This essay is a companion piece by Daniela K. Helbig for the article, ‘Life without toothache’, in the latest issue of the Journal of the History of Ideas, 80/1 (2019), 91-112.

Writing tools: between the history of ideas and media theory

Openly and not without irony, the Enlightenment physicist, satirist, and public intellectual Georg Christoph Lichtenberg acknowledged the mercantile origin of his notebooks. Kept from at least 1765 until his death in 1799, they made him famous under the name of Sudelbücher (digitized version at UB Göttingen):

Merchants have their waste book, Sudelbuch or Klitterbuch in German I believe, in which they list all that they have sold or bought every single day, everything as it comes and in no particular order. The waste book’s content is then transferred to the Journal in a more systematic fashion, and at last it ends up in the “Leidger [sic] at double entrance,” following the Italian way of bookkeeping. […] This is a process worthy of imitation by the learned.”(See Ulrich Joost’s analysis in this volume, 24-35.)

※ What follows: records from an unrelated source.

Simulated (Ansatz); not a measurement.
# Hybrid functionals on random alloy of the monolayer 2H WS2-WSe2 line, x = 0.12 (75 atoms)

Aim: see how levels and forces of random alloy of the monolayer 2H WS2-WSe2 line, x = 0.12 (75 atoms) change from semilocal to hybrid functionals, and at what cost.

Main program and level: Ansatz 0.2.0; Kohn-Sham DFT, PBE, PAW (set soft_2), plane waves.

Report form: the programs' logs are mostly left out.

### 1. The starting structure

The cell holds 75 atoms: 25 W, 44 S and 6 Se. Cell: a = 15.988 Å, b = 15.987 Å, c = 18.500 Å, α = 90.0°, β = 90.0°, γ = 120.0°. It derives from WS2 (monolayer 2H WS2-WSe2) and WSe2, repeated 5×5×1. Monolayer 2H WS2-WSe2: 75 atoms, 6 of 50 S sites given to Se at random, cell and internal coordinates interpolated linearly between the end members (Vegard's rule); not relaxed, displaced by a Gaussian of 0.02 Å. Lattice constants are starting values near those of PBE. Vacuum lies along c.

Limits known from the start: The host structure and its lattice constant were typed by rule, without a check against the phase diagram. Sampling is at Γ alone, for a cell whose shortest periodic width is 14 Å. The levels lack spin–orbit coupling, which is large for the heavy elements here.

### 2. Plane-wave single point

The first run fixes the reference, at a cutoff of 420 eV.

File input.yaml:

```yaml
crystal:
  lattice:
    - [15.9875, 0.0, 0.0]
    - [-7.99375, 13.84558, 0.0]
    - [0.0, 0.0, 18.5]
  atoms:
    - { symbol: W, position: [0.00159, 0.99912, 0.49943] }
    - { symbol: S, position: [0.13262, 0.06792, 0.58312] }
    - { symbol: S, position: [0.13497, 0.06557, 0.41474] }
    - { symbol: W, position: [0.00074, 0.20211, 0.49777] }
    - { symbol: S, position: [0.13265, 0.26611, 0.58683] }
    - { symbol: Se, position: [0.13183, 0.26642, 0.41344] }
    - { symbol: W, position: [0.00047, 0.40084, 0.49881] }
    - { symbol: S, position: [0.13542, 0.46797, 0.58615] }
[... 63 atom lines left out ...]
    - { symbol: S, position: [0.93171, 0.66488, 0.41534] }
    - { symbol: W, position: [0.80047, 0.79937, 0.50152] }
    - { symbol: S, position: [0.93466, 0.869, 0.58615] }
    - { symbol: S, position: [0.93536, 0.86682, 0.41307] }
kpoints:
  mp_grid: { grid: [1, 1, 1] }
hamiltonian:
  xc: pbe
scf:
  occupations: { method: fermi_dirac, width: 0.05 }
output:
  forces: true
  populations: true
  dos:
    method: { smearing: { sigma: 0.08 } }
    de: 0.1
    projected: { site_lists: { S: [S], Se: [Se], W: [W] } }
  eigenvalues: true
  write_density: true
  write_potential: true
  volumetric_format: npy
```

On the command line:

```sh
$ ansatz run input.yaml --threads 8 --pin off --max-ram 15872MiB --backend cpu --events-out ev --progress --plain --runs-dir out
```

In this deliberate attention to his writing and note-taking process, Lichtenberg proves himself to be characteristically skeptical of any notions of thoughts and ideas simply pouring out from the heads of the “learned,” the scholarly equivalent of what was soon to be celebrated by the Romantic cult of creative genius. Instead, the abstract “idea” takes shape through concrete material processes of scribbling and copying. As Friedrich Nietzsche famously conceded to his friend Heinrich Köselitz a century later, “You are right — our writing tools take part in the forming of our thoughts.”  But just how do they do so? This question forms the point of intersection between intellectual historians and media theorists, and other disciplines interested in the material history of text production, notably historians of the book and historians of science. Ideas have a history, but so do the tools that lend disembodied ideas their material shape −− most commonly, text on a page. The text is produced with the help of writing tools such as pencil, typewriter, or computer keyboard, and of note-taking tools such as ledger, notebook, or mobile phone app. These tools themselves embody the merging of often very different histories. Lichtenberg’s notebooks are a good example, drawing as they do on mercantile bookkeeping, the humanist tradition of the commonplace book, and Pietist autobiographical writing (see Petra McGillen’s detailed analysis).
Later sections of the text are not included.